You couldn’t have scripted a better ending to a season than the one Tanner Gray enjoyed on Sunday.
At just 19 years of age, Gray wrapped up his sophomore season behind the wheel in NHRA’s factory hot rod category with a perfect finish, winning the race and ultimately the championship just one year removed from winning Rookie of the Year honors Sunday at the 54th annual Auto Club NHRA Finals at Auto Club Raceway at Pomona.
Gray followed up his sensational rookie campaign with an eight-win season culminating with four final rounds in the season’s final six races to earn the first championship for Gray and the Gray Motorsports team. And, with no pressure on the team after securing the title following qualifying on Saturday, Gray went out and capped the near-perfect weekend with a win, the 13th of his career.
“I think for me, I just had no pressure. This was probably the most relaxed Sunday I have had ever,” Gray said. “Even when you are not in the Countdown and you are just racing in the regular season, you still have that pressure because you want to win. For me, coming in here, it was all about trying to enjoy the moment. We wrapped up the championship in qualifying, so I just wanted to enjoy it and not get too wrapped up in winning or losing. We had already won seven races and that is really good and, while we obviously wanted to win more, at the same time I just wanted to enjoy the time with those guys and make the most out of it. Obviously winning the championship and winning the race just added to that.”
Gray capped the 2018 season with a win over Drew Skillman in the finals Sunday in Pomona, easily cruising to the victory after Skillman lit the red bulb by -.002. Gray, known for his lighting-quick reaction times, had a .010 light in the final and ran a 6.519-second pass at 211.86 mph in the Gray Motorsports Valvoline Chevrolet Camaro to pick up the win.
In fact, it was his reaction times that helped carry him throughout the season. With the best reaction-time average in the Pro Stock category, Gray made it a personal goal for himself to have double-zero reaction times throughout the weekend, falling short of that mission by just two.
“That was the goal. Obviously we didn’t get that done, but we got six of them and missed the final one by a thou. I told Dave (Connolly) before we went up there, win or lose, I just want to be double-zero,” Gray said. “It was a really good weekend. I love this track as far as reaction times go. For whatever reason, I am just really good here. The way we setup the clutch is exactly how I want the pedal. I feel like when I am sitting up there I am looking at a practice tree.

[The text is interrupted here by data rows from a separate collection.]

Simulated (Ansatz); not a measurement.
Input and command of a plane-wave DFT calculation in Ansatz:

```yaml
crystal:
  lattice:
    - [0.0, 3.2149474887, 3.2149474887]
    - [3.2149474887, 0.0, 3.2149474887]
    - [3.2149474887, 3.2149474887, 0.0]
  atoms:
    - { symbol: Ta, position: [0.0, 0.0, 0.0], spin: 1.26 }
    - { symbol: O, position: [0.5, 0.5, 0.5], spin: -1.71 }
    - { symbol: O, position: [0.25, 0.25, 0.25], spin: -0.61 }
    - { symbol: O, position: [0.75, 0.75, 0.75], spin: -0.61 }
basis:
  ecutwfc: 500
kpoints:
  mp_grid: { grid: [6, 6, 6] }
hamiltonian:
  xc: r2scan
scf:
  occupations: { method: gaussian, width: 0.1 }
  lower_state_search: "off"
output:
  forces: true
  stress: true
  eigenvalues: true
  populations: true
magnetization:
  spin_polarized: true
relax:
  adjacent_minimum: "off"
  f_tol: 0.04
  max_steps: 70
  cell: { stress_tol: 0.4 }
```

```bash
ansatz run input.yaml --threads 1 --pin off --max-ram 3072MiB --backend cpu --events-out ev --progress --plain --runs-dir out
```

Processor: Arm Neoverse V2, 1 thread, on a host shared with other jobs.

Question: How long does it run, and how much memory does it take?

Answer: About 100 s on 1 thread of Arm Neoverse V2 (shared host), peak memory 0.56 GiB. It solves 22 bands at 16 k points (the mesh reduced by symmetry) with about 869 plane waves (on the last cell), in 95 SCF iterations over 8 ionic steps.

“I feel like I can move around and do whatever I want with the clutch and I don’t know what happened when I missed it. The sun was sitting awkward in the tree, but I had already seen that look in qualifying. Either way, we still came out with the win.”
Gray added wins over Jason Line, Erica Enders and Shane Gray to record his eighth victory of the year. Enders gave Gray his closest battle of the afternoon in round two, with Gray earning the holeshot win with a 6.563 to a 6.562, earning the advantage with a dead-on .003 light. In the semifinal, Line tried to get the best of his opponent with a perfect light, but shook the tires and had to abort the run.
Skillman, in his third final round of the year, had wins over Jeg Coughlin, Greg Anderson and Alan Prusiensky.
Gray finishes the year with an impressive run that saw he and his Gray Motorsports team take three wins in the Countdown and seven of the final 15 races of the year. The team started slow with a couple of early exits in the season’s first few races, but gradually found its footing as the season progressed. The team took the lead for good following a huge victory at the Chevrolet Performance U.S. Nationals and never looked back.
“Even after we won Gainesville, I feel like we still struggled a little bit,” Gray said. “At the beginning of the season we tested so much before we went to Pomona and we even stayed after Pomona and tested and then we stayed after Phoenix and tested and we were testing in between races during the summer. That is when it is long. All of those back-to-back races and then you are testing in the middle of the week and it just makes it tough.
“To finally see all that pay off there toward the middle of the season was awesome. There for a while we were doing all of this work and not seeing the results that we wanted. For whatever reason, everything switched and we started knocking out some wins and then coming into the Countdown we knew what we had to do. We knew how we had to race the car from the mistakes that we made last year and Dave (Connolly) and all of those guys did it. I was just the monkey behind the wheel.”
And it is Connolly that Gray credits most with his win. After coming up short of the title during his rookie campaign, Connolly helped guide Gray both on the track and off of it, helping keep his emotions in check and focused on the job at hand.
“I’m obviously a pretty emotional guy. I get down on myself and stress about the little things and that is one of the things he has helped me out with a lot is letting it go, moving on, and going up there and focusing on the next run,” Gray said. “I think that really came into effect at Charlotte for me. I ripped the tree all day and then I go up there against Jason (Line) and, for whatever reason, I am 44 and I was pretty mad about that. He sat me down and said, ‘look dude, we’ve got another race to go and we can’t do this if you are all spun out. Get your head together and move on. That really helped put things into perspective.”
Gray concludes, not only the season, but potentially his NHRA career with Sunday’s championship, as Gray looks to make the jump to NASCAR’s K&N East Series in 2019 and beyond.
And if indeed this was the final time NHRA saw Gray behind the wheel, it was the perfect ending to a wonderful season for one of NHRA’s brightest young talents.